But sometimes correctness isn’t the absolute most important thing. Let’s take browser or mobile games, for instance. If your game takes too long to load, your players will just go do something else and they might not ever come back. It’s much more important to be fast than it is to be perfect if you want to make money on a game like that. And if something does go wrong and a player gets mad because their data didn’t get saved correctly, you can just give them game currency until they’re happy again.
In a situation where performance is more important than correctness, normalization is the anti-pattern. Like I said, it’s all about context!
To be clear, there are some things that are just a terrible idea no matter what you’re doing. I don’t care how clever you think you are, your variable names need to make sense. And no matter how well it performs, if your system is so confusing than no one can make updates, then it’s a bad system. But for the most part whether or not something is an anti-pattern is about what you’re trying to accomplish more than it’s about the “anti-pattern” itself.

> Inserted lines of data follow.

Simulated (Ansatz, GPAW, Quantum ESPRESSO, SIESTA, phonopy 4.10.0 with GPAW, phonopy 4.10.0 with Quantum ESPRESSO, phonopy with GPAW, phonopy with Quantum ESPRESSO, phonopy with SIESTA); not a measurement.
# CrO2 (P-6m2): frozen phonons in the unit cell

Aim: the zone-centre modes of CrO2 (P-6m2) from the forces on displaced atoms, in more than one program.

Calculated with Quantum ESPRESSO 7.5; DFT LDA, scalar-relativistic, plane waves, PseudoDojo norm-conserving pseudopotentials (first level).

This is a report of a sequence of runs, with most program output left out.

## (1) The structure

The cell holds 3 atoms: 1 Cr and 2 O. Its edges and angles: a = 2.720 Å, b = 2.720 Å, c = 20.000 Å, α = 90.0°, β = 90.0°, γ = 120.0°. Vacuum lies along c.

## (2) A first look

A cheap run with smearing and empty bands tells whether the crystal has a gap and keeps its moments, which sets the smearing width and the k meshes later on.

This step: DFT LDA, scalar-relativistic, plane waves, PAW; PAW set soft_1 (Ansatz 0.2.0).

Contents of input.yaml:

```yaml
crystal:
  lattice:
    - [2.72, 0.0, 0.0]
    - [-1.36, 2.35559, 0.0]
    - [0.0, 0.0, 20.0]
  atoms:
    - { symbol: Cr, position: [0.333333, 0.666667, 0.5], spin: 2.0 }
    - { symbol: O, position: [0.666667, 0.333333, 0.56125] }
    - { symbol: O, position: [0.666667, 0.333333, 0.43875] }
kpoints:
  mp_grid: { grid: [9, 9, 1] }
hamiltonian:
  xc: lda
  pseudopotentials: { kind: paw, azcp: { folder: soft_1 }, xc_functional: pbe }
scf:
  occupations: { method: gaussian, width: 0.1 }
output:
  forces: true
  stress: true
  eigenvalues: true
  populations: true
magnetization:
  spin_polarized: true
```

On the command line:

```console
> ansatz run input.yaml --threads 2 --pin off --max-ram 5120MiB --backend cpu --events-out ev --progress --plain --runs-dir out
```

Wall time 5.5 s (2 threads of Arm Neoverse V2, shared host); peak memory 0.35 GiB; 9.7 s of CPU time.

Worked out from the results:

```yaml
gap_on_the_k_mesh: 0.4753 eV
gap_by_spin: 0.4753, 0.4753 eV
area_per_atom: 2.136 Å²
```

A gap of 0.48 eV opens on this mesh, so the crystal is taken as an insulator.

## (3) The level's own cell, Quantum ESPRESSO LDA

Everybody likes code that makes sense to them, and everybody likes to feel like they’re doing things the right way, but rigidly following “best practices” just isn’t good enough. If it doesn’t help you achieve your greater goals for your application (ie not just gold-plating your code, but providing value to your users or customers), it’s just not a good idea no matter how many experts call it a best practice.
And yes, that means you can’t know if your code is good or bad without knowing exactly what you’re trying to do. Welcome to professional programming!
Today’s code smell is long parameter lists. If you have lots and lots of parameters, something is likely going wrong.
Odds are good your method is just doing too much, which leads to confusing code that’s hard to understand and change. Another reason lots of parameters causes problems is that when you call that method, it’s very easy to accidentally get two parameters of the same type in the wrong order (not that that’s ever happened to me or anything).
How do you fix it?
Well, if you can break your method into separate methods that each do just one thing, do that. Not only does that solve the problem of a long, confusing, easy to mess up list of parameters, it also fixes the related problem of your method being confusing because it does too many things.
Another option if you can’t break up your method is to make a new object that holds all the parameters. Having named fields in the new object makes it a lot easier to keep track of which value goes where. If you already have an object that most or all of the parameters come from, it’s often simpler just to pass that along instead of pulling values out and passing those into the method you’re calling.
However, the more objects your caller and callee have in common, the more closely coupled they are. If your classes aren’t already closely coupled you’re probably fine to add another object they both use, but if they already have a lot in common then you should think about whether you really need that object. Of course, if your classes are extremely closely related they should maybe just be one class, but that’s a separate code smell.
And if breaking the big method into smaller ones means that the smaller ones absolutely always have to be called together, it’s probably better to leave it as one big method with lots of parameters. If you have to just remember what order to call the smaller methods in you’re asking for trouble, you will definitely mess that up sooner or later. A huge part of being a good programmer is accepting that it’s very very easy to mess it up and trying to avoid the most obvious pitfalls.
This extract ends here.